What is the limit of |x-1|/(x-1) as x approaches 0?

a pretty basic question i assume, but i'm very confused. my textbook just says that it does have a limit (that was the original question) but i can't get to the same answer.
here's something i've come up with:
|x-1|=x-1, if x>1 and -(x-1) if x<1
the limit of |x-1|/(x-1)as x->0 from the left would be -(x-1)/(x-1)=-1
the limit of |x-1|/(x-1) as x-> from the right would be (x-1)/(x-1)=1
which then says that the limit of |x-1|/(x-1) as x->0 doesn't exist.

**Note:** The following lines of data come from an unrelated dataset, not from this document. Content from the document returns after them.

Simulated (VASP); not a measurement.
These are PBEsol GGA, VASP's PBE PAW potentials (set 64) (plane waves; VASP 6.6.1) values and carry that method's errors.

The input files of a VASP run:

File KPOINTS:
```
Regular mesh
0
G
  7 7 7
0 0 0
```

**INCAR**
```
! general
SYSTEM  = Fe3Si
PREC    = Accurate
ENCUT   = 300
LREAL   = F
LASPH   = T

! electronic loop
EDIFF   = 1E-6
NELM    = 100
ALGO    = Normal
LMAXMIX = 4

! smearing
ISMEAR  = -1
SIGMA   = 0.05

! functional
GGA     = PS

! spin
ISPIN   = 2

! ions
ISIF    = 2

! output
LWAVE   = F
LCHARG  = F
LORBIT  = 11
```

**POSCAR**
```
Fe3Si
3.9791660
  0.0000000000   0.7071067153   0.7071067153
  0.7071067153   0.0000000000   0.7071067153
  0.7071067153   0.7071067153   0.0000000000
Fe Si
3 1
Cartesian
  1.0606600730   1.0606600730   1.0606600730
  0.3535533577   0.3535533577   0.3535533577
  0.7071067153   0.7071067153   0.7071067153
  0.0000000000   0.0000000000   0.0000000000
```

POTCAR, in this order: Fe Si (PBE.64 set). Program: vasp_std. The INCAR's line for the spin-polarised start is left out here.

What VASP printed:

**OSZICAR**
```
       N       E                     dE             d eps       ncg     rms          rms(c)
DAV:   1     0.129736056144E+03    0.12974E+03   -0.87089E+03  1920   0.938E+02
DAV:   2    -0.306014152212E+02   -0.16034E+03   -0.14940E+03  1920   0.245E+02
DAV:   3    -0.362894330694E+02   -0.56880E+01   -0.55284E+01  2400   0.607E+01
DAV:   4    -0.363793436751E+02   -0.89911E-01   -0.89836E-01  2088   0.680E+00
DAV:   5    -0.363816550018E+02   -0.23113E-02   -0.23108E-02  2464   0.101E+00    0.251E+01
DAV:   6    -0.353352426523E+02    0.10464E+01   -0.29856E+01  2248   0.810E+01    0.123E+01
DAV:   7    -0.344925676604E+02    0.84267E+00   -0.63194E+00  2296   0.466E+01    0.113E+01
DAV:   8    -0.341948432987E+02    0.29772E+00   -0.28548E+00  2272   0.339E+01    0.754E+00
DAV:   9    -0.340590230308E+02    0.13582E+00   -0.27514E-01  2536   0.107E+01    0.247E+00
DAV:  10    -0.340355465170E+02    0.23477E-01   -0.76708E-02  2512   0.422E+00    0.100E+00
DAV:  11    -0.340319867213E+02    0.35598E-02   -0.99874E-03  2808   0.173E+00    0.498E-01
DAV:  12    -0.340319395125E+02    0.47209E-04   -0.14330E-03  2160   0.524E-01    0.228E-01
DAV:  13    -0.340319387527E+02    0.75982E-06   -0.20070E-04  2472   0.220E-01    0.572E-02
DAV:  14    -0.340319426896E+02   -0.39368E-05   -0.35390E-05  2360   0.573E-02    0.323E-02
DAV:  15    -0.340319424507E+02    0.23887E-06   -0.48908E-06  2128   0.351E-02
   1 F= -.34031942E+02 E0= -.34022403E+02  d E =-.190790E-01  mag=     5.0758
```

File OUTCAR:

so i'm a bit lost. thanks in advantage.

1 Answer
Jun 21, 2018

Check below

Explanation:

#|x-1|# is not affected when #x# is near #0#, it is affected when #x# is approaching #1#

#lim_(xto0)(|x-1|)/(x-1)=(|0-1|)/(0-1)=|-1|/(-1)=1/(-1)=-1#

In the case that #x# approaches #1# we'll need to determine if it approaches #1# from the left or right because if #x->1^+# then #x>1# #<=># #x-1>0# which means that the limit would be #lim_(xto1^+)(|x-1|)/(x-1)=lim_(xto1^+)(x-1)/(x-1)=1#

If #x# approaches #1# from the left then #x->1^(-)# which means #x<1# #<=># #x-1<0# and

#lim_(xto1^(-))(|x-1|)/(x-1)=lim_(xto1^(-))(-(x-1))/(x-1)=-1#

Because #lim_(xto1^+)(|x-1|)/(x-1)!=lim_(xto1^(-))(|x-1|)/(x-1)#

#lim_(xto1)(|x-1|)/(x-1)# does not exist.

Note: When we say "near" in mathematics we are referring to an infinitesimal small region, #0# is not near #1# so taking the sided limits when #x->0# does not mean that the function will have the same behaviour as if #x# was approaching #1#

graph{|x-1| [-2.03, 3.446, -1.114, 1.622]}
here is a graph of #y=|x-1|# you can see that the sign changes near #1# and not #0#